Metadata-Version: 2.4
Name: shap-monitor
Version: 0.0.1
Summary: A monitoring tool for SHAP values in machine learning models.
License-File: LICENSE
Author: Avik Basu
Author-email: avikbasu93@gmail.com
Maintainer: Avik Basu
Maintainer-email: avikbasu93@gmail.com
Requires-Python: >=3.11
Classifier: Programming Language :: Python :: 3
Classifier: Programming Language :: Python :: 3.11
Classifier: Programming Language :: Python :: 3.12
Classifier: Programming Language :: Python :: 3.13
Classifier: Programming Language :: Python :: 3.14
Requires-Dist: numpy (>=2.0.0,<3.0.0)
Requires-Dist: pandas (>=2.0.0,<3.0.0)
Requires-Dist: pyarrow (>=22.0.0,<23.0.0)
Requires-Dist: shap (>=0.50.0,<0.51.0)
Description-Content-Type: text/markdown

# shap-monitor

Production ML explainability toolkit for monitoring SHAP values over time. Track how your model's explanations evolve, detect explanation drift, and maintain interpretability at scale.

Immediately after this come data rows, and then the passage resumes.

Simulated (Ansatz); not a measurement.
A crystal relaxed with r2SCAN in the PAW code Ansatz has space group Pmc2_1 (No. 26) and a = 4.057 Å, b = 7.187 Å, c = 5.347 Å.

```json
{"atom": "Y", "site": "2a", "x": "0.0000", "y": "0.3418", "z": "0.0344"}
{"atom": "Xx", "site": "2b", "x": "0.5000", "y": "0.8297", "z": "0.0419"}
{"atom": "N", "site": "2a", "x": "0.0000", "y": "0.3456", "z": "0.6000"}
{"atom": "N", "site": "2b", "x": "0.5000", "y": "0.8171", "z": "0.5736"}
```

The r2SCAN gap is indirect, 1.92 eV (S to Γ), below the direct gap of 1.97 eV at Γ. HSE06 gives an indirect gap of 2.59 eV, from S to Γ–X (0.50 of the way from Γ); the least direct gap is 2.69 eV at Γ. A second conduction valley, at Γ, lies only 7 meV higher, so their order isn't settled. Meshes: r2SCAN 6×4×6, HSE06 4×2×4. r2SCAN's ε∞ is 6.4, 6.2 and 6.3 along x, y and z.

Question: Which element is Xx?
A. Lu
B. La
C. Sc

![Work in Progress](https://img.shields.io/badge/status-work%20in%20progress-yellow)
![Python Version](https://img.shields.io/badge/python-3.11+-blue)
![License](https://img.shields.io/badge/license-Apache%202.0-green)
[![codecov](https://codecov.io/gh/ab93/shap-monitor/branch/main/graph/badge.svg)](https://codecov.io/gh/ab93/shap-monitor)

## Overview

Most SHAP tooling focuses on development and analysis. shap-monitor bridges the gap for production monitoring, helping ML teams understand when and how their models' explanations change over time, compare reasoning across model versions, and detect shifts in feature importance patterns.

## Key Features

- **Explanation Logging**: Automatically log SHAP values for production predictions with configurable sampling
- **Flexible Storage**: Parquet-based storage with pluggable backend support
- **Multiple Explainers**: Works with TreeExplainer, LinearExplainer, and other SHAP explainers

## Installation

This project uses Poetry for dependency management. Ensure you have Python 3.11 or higher installed.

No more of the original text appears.